It’s easy to exaggerate just how good a television show or film actually is. But you won’t find too many people who watched the final instalment of the second series of Sherlock who weren’t on the edge of their seat for long periods.
Steven Moffat and Mark Gatiss’ show will surely now go down as a modern classic.
Even though it’s only January it’s quite likely we’ve just seen the TV highlight of the year.
The story sees Moriarty, played by Irish actor Andrew Scott (pictured with Holmes, Cumberbatch, above), launch his masterplan that will lead to the downfall, literally in this case, of his nemesis Sherlock Holmes.
As the net tightens around Sherlock, our hero finds that he is fast running out of friends.
The outlook gets bleaker for him with every passing minute as only the lovely Molly and the ever loyal Watson stand by our hero.
It’s an intricate story that could very well have got lost up its own backside, but Doctor Who’s Toby Haynes proves than a deft choice as director with the tension ratched up every time that Moriarty’s plan unfolds.
The performances are uniformly excellent with Cumberbatch being the stand out.
He shows a vulnerable side to Sherlock without compromising the character’s hard edge reputation and creates a multi-layered character that could very well be THE definitive onscreen Sherlock – it would be churlish in the extreme to suggest otherwise.
Martin Freeman also excels as John Watson, a loyal and true friend to the end.
He gives his character a steely resolve that’s tinged with a tenderness that’s never far from the fore.
Louise Brearly also gets more to do as Molly as her relationship with Sherlock grows.
In fact she’s key to the episode’s finale which is still shrouded in a degree of mystery as the credits roll.
It’s the finale that will have people talking around the watercoolers this week.
The final stand off between Sherlock and Moriarty is as poignant as it is gripping as the foes keep upping the stakes until there’s nowhere left to go but down.

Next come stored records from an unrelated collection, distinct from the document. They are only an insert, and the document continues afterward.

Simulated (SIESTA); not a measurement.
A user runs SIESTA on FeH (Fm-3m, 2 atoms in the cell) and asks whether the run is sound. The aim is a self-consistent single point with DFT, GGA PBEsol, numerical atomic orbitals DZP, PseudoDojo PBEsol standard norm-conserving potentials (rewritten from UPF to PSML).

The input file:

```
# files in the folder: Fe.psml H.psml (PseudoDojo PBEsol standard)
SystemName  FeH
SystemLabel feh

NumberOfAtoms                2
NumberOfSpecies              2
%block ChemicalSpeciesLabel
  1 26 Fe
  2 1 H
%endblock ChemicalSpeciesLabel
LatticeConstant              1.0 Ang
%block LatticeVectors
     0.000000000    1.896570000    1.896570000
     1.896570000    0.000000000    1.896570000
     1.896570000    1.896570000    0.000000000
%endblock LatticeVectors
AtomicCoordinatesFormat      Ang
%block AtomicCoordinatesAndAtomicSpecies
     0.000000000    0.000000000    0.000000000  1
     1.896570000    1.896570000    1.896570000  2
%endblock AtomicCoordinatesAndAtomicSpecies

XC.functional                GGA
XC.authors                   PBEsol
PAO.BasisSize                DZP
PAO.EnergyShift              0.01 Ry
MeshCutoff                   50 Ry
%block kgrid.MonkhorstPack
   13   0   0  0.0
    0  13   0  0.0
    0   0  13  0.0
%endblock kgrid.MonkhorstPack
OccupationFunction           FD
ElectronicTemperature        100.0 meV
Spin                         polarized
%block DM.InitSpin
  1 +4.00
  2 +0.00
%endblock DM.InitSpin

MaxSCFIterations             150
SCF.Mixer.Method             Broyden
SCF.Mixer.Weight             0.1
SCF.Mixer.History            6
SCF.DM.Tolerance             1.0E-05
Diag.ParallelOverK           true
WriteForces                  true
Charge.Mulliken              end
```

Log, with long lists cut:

Andrew Scott deserves credit for his turn as Moriarty here. Throughout the series he has been portrayed as a one dimensional panto villain.
Here though we get to see him as intended, as Sherlock describes him a ‘spider’ spinning a thousand webs.
He’s utterly terrifying at times and a worthy adversary for our hero.
Overall, this is an incredible piece of storytelling that could very well be the highlight of the best programme to grace our screens in a long, long time.
It’s elementary that we’ll be watching series 3 even though it could be years away.